U.S. Government shutdown threatens world's poor, World Bank says
Pledging aid for those in poverty, bank warns that emerging markets, developing countries could be hurt
World Bank President Jim Yong Kim warned that a partial government shutdown in Washington could have troubling consequences for the world's poor. Kim made the announcement as laid out a new plan that includes a major increase in funds to assist those living in poverty in nations scarred by war.
World Bank President Jim Yong Kim assumed his post last year. He has launched a major reorganization of the bank to make the institution more nimble and useful, especially to middle-income countries.
Kim assumed his post last year. He has launched a major reorganization of the bank to make the institution more nimble and useful, especially to middle-income countries. He is seeking to revitalize the bank around a poverty-eradication goal.
He maintains that inequality and limited opportunities for the poorest people in each country can drive instability and breed conflict. Kim pointed to the changes wrought in the Middle East, where a wave of protests in the "Arab spring" drove decades-old rulers from power.
"This is what happens when prosperity is reserved for a select few," he said. "All of those left out feel deeply the burn of inequity."
Kim committed the bank in April to twin goals: One, eliminating extreme poverty by 2030 and secondly, boosting the incomes of the poorest 40 percent of the population in each country.
The World Bank, Kim says must focus on "bold" projects and technical solutions to countries. This will involve working with the bank's private sector arm, the International Finance Corporation, or IFC, to encourage businesses to create jobs in poorer countries.
"Embracing the private sector and their role in development is not about whether you like the private sector or you have warm feelings about (it)," he said. It's impossible to eliminate poverty and meet the infrastructure needs of poor countries with public money alone, he says.

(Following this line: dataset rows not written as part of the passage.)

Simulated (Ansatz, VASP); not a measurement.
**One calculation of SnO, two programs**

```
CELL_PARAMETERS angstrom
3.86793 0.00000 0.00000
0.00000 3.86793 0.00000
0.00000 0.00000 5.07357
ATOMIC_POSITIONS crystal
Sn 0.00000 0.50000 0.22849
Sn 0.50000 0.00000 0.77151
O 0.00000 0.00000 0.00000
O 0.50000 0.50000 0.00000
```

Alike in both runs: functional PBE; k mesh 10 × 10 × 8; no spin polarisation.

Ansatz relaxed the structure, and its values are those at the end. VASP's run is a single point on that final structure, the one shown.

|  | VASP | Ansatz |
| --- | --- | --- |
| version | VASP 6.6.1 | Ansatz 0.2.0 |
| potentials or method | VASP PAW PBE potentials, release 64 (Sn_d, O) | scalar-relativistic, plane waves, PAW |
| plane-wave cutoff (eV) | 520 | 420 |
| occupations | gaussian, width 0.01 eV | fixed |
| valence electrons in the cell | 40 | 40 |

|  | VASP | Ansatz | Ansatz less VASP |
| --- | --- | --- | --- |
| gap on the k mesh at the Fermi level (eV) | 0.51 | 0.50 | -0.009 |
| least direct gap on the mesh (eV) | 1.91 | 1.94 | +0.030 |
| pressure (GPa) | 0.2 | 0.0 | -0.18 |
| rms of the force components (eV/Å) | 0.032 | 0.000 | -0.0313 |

India alone is likely to need $1 trillion for infrastructure in the next few years. Aid from the official sector currently only totals about $125 billion annually.
In turn, the World Bank will need to concentrate on so-called "fragile states," those either in conflict or in danger of it, which will house most of the world's poor people in the next five years. Kim said the bank's fund for the poorest will plan to increase its funding to fragile states by 50 percent over the next three years, as would the IFC.